Monday, December 28, 2015

Poppies in a Copper Pot

It's very difficult to photograph a painting that has a shiny black background.

Well, actually, the black is red and green and blue and more mixed together to make black.

The leaves are made of blues, greens and purples but are lost in the background if the light is too low. That's on purpose. The stars of the show are the beautiful poppies.




This picture taken outside shows the color better without so much reflected light.
You can see the color in the leaves better in this shot.



This painting is acrylic on canvas 36x48

Saturday, March 14, 2015

By the Light of the Moon

I'm having a lot of fun with encaustic painting.

I'm not doing encaustic painting in the traditional sense as described on wikipedia http://en.wikipedia.org/wiki/Encaustic_painting but I call it encaustic because that sounds so much more artistic to me than "Yep. I melted crayons with an pink embosser that I bought at Hobby Lobby." (Disclaimer: pink was the only color they had the day I was at Hobby Lobby to buy the embosser.)

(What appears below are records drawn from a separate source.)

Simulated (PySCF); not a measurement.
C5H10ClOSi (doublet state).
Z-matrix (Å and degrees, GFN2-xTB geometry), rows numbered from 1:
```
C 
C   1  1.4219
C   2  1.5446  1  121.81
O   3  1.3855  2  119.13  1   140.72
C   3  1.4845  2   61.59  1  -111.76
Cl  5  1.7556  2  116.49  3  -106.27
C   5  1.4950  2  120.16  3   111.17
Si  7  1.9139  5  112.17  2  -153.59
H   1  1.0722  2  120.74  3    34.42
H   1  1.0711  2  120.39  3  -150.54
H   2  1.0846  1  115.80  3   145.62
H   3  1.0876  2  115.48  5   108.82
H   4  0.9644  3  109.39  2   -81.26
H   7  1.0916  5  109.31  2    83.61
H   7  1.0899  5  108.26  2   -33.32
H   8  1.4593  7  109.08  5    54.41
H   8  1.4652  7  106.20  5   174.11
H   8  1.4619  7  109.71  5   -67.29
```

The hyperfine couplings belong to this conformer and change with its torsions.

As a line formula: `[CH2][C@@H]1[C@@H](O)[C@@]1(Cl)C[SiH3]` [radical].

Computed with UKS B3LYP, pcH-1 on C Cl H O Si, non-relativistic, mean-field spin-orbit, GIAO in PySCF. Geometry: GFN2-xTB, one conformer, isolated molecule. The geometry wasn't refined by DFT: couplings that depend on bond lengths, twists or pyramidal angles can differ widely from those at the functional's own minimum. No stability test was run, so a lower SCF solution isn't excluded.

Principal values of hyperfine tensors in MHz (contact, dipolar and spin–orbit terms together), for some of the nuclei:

For this painting I started with an art board that had been painted black years ago. I added more black, purple and blue to the background to give it some depth and to make it a little moreinteresting in the light. You can't see anything but black form this photo.

The tree trunks and branches and the ground were all painted with acrylic paint. I had a little white moon at first but then decided it needed a big moon. The moon is white and yellow and was painted with thick acrylic paint so it has a lot of texture.

The leaves for the tree were the fun part. I chose several shades of yellow, orange and red and melted them with the embosser. The fun part is watching the melted wax swirl together and form interesting shapes and color combinations. The artist has a little control over where and how much wax to put in a particular spot, but a lot of the process is chance. It is guided chance, but chance none the less.

I'll have this painting in Hilldale's Art for Missions Silent Auction at the end of March.

Sunday, January 25, 2015

Abstract Painting - Melted Crayon

My newest painting is melted wax crayons on canvas paper mounted to cardboard.
I suppose you could call it an encaustic painting, technically encaustic paintings are made with melted colored bees wax, not melted crayons. But encaustic sound so much more artistic. lol





I had the dining room in mind as I was creating this painting.
The room is painted in and decorated in whites and golds.
There's a small space between the kitchen door and the entry hall door that seemed like the perfect place for a painting like this.


Do paintings need names? I don't know.
for right now this one does not have a name. Maybe you can suggest one in a comment.
But actually, that's the cool thing about abstract art is that it says different things to different people, so I guess giving it a name takes that away to some extent. 
I may not ever name it now that I've thought about it.


I didn't know how to sign the painting. I tried painting my name with acrylic paint. It just slid around on the wax. I tried writing with a sharp crayon. Bad idea.
So I scratched my name in the wax with a sharp pencil and then filled in the scratched part with gold paint. I'm happy with how it turned out.